Fast releases demand binary updates.. (Was: Release schedule
jrhett at svcolo.com
Thu Jan 5 01:26:31 PST 2006
On Fri, Dec 23, 2005 at 11:36:11AM +1030, Daniel O'Connor wrote:
> On each 'client' PC..
> NFS mount /usr/src and /usr/obj
Works fine on home computers behind firewalls.
Useless on public servers that don't run RPC.
Useless on flash-based servers where minimizing writes is necessary.
(mergemaster does far far far too many writes)
> You are putting words in the mouth of core@ -
Sorry. As said before, the topic is always struck down and nobody from
core has ever stood up to say "we'll support this". I don't know whose on
core this week, nor will I at any given time. I just know that core has
either struck it down or been Silent.
> I find it very hard to believe
> that core would suggest someone NOT implement a good framework for doing full
> binary upgrades via the network.
A good binary update mechanism shouldn't be just the network. Updates from
flash devices, ISO images, etc should all work much the same way.
> Unless you mean "core@ said they would not support packaging the base" which
> is different.
People have clearly identified the problems that prevent a useful binary
update mechanism from working, and what they need from core. Some have
asked for core packages, others have other ideas, and some have said
"anything that gives me versioning ability" and
> > For binary upgrades without booting from CD-ROM to be possible, we need
> > versioning of some sort at the OS level. Core OS packages are the most
> This is not true - I don't see it as being mandatory to be able to apply
> binary updates. (Case in point - freebsd-update works fine without it)

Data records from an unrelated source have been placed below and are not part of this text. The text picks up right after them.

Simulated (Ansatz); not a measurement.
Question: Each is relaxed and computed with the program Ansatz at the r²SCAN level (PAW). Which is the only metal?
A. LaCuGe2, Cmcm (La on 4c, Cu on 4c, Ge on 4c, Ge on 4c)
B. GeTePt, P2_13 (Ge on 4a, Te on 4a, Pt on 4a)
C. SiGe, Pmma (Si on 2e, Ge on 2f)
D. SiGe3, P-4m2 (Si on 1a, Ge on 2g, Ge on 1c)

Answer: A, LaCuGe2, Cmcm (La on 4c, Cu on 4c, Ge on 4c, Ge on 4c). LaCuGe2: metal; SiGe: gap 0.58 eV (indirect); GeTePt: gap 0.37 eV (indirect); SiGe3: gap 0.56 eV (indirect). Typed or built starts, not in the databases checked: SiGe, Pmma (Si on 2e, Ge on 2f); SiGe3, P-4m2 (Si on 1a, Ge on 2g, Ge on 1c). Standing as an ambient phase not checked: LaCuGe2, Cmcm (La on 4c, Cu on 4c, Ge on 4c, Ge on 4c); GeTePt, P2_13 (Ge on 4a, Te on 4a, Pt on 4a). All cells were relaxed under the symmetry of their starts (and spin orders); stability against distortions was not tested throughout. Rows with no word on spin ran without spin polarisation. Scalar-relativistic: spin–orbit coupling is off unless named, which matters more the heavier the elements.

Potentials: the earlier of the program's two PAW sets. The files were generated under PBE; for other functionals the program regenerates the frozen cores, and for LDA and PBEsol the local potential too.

freebsd-update works "fine" if you run GENERIC with no build options.
Back to "useful for home computers".
freebsd-update is hampered by the exact problems I'm listing here.
Difficulty determining "what I have", no method to store "what I did" and
no effective backout mechanism to speak of.
Nobody that I know cares whether or not the solution manifests as core os
packages, but some sort of core versioning ability has to be developed and
supported by the core.
> > popular suggestion, but not the only path. Every year this topic comes up
> > and gets struck down again.
> Yes, because a) it isn't necessary, b) it may not solve the problem, c) there
> are no patches to evaluate.
> I think the people suggesting it see it as a panacea to fix their problems but
> haven't fully evaluated it.
You're arguing my own points. Again, nobody (that I know) cares that it
manifests as core OS packages. Certainly the existing package system used
for ports wouldn't work as-is for this task.
But the have/did/undo problems remain to be solved.